Submitted by Coopossum t3_125vy19 in Futurology

As a translator by trade who since moved on to greener pastures, I feel like I've seen the developments regarding generative AI before. Something very similiar happened a few years back, when neural networks lead to a big jump in the quality of machine translation output. Jobs in the translation industry have not been the same since, although the downward trend actually started a bit earlier than that.

I think it all began with the introduction of CAT (computer-aided translation) tools in the early 90s. These dissect texts into small chunks, often on the sentence level, and save them together with their translations in a database. If a similar segment shows up in a later text, the software fetches the previous translation and suggests using all or part of it, potentially saving the translator time and increasing their productivity.

Translators could now translate more text in less time, and for freelancers, this could also translate (ha) into higher income. But big translation agencies had something different in mind: They would use the productivity boost to lower their prices and undercut the competition in the hopes of attracting more customers.

Obviously, competing companies would do the same, so the rates translators could realistically ask for entered a downward spiral. When neural networks and translation tools like DeepL arrived, there already wasn't much left to disrupt.

A translator's income is now laughably low even in my home country Germany, where the profession has traditionally been highly regarded. Your only chance at making a decent living in the industry is to be a very skilled freelancer who offers additional services that are not as easily automated or if you start your own translation agency and pay other translators pennies instead.

Most employed translators now work as low-paid project managers, coordinating the translation process between the clients and a pool of freelancers instead of translating anything themselves. Those who actually do translate texts often have to pre-translate them using DeepL or similar tools and then try to salvage the results.

The combined household income of two people working in the translation industry often won't even get them into the middle class. Instead of increasing prosperity, technological progress destroyed it.

I think something similar will happen to other industries due to the proliferation of AI-based tools, but maybe I'm comparing apples with oranges? I'm interested to hear what others think about this example. Maybe there's some hope after all.
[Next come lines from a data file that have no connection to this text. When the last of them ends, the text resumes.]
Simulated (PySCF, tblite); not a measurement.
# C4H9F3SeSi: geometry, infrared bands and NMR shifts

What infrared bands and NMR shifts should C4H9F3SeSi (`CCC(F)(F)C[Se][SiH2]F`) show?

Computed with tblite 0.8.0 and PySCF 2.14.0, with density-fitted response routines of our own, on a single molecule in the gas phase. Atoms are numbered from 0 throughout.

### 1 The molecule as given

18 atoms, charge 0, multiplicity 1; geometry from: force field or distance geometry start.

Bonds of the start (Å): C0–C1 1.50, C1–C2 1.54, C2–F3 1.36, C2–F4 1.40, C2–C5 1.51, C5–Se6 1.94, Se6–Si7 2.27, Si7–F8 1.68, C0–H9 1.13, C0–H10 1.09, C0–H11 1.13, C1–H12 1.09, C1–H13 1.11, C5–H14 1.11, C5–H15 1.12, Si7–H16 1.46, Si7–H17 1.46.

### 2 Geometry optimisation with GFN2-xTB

As a sidenote, I do think that some of the damage to the translation industry could have been mitigated if the translators would have actually fought back instead of just accepting the terms dictated by the big agencies. Unions in Germany are still comparatively strong, and there's a huge trade union that would have helped translators fight for better working conditions if they had been willing to become members. But alas, I don't know a single one who did, apart from myself.